Skip to contents

Calculate the "Bayesian Spatial Scan Statistic" by Neill et al. (2006), adapted to a spatio-temporal setting. The scan statistic assumes that, given the relative risk, the data follows a Poisson distribution. The relative risk is in turn assigned a Gamma distribution prior, yielding a negative binomial marginal distribution for the counts under the null hypothesis. Under the alternative hypothesis, the

Usage

scan_bayes_negbin(
  counts,
  zones,
  baselines = NULL,
  population = NULL,
  outbreak_prob = 0.05,
  alpha_null = 1,
  beta_null = 1,
  alpha_alt = alpha_null,
  beta_alt = beta_null,
  inc_values = seq(1, 3, by = 0.1),
  inc_probs = 1
)

Arguments

counts

Either:

  • A matrix of observed counts. Rows indicate time and are ordered from least recent (row 1) to most recent (row nrow(counts)). Columns indicate locations, numbered from 1 and up. If counts is a matrix, the optional matrix argument baselines should also be specified.

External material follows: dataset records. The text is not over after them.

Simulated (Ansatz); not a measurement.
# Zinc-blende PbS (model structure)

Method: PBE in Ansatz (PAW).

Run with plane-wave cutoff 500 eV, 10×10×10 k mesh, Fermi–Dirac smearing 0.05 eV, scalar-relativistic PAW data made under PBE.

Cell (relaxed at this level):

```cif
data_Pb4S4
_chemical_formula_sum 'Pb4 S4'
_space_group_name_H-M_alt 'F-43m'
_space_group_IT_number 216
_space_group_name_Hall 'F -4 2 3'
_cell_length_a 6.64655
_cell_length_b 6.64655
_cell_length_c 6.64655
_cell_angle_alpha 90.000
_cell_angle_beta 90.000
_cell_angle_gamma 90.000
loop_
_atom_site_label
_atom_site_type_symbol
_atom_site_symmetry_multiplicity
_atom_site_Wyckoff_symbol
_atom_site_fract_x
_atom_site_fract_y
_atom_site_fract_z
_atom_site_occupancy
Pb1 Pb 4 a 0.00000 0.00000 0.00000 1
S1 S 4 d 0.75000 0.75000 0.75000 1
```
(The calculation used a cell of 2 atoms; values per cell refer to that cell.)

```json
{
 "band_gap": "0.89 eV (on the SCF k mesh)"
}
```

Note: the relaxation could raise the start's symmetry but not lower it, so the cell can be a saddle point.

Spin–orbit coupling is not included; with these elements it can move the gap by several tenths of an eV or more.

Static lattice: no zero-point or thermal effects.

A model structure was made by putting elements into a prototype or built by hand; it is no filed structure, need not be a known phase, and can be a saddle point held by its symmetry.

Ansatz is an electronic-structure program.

  • A data frame with columns "time", "location", "count", "baseline". Alternatively, the column "baseline" can be replaced by a column "population". The baselines are the expected values of the counts.

zones

A list of integer vectors. Each vector corresponds to a single zone; its elements are the numbers of the locations in that zone.

baselines

Optional. A matrix of the same dimensions as counts. Not needed if counts is a data frame. Holds the Poisson mean parameter for each observed count. Will be estimated if not supplied (requires the population argument). These parameters are typically estimated from past data using e.g. Poisson (GLM) regression.

population

Optional. A matrix or vector of populations for each location. Not needed if counts is a data frame. If counts is a matrix, population is only needed if baselines are to be estimated and you want to account for the different populations in each location (and time). If a matrix, should be of the same dimensions as counts. If a vector, should be of the same length as the number of columns in counts.

outbreak_prob

A scalar; the probability of an outbreak (at any time, any place). Defaults to 0.05.

alpha_null

A scalar; the shape parameter for the gamma distribution under the null hypothesis of no anomaly. Defaults to 1.

beta_null

A scalar; the scale parameter for the gamma distribution under the null hypothesis of no anomaly. Defaults to 1.

alpha_alt

A scalar; the shape parameter for the gamma distribution under the alternative hypothesis of an anomaly. Defaults to the same value as alpha_null.

beta_alt

A scalar; the scale parameter for the gamma distribution under the alternative hypothesis of an anomaly. Defaults to the same value as beta_null.

inc_values

A vector of possible values for the increase in the mean (and variance) of an anomalous count. Defaults to evenly spaced values between 1 and 3, with a difference of 0.1 between consecutive values.

inc_probs

A vector of the prior probabilities of each value in inc_values. Defaults to 1, implying a discrete uniform distribution.

Value

A list which, in addition to the information about the type of scan statistic, has the following components: priors (list), posteriors (list), MLC (list) and marginal_data_prob (scalar). The list MLC has elements

zone

The number of the spatial zone of the most likely cluster (MLC).

duration

The most likely event duration.

log_posterior

The posterior log probability that an event is ongoing in the MLC.

log_bayes_factor

The logarithm of the Bayes factor for the MLC.

posterior

The posterior probability that an event is ongoing in the MLC.

locations

The locations involved in the MLC.

The list priors has elements

null_prior

The prior probability of no anomaly.

alt_prior

The prior probability of an anomaly.

inc_prior

A vectorof prior probabilities of each value in the argument inc_values.

window_prior

The prior probability of an outbreak in any of the space-time windows.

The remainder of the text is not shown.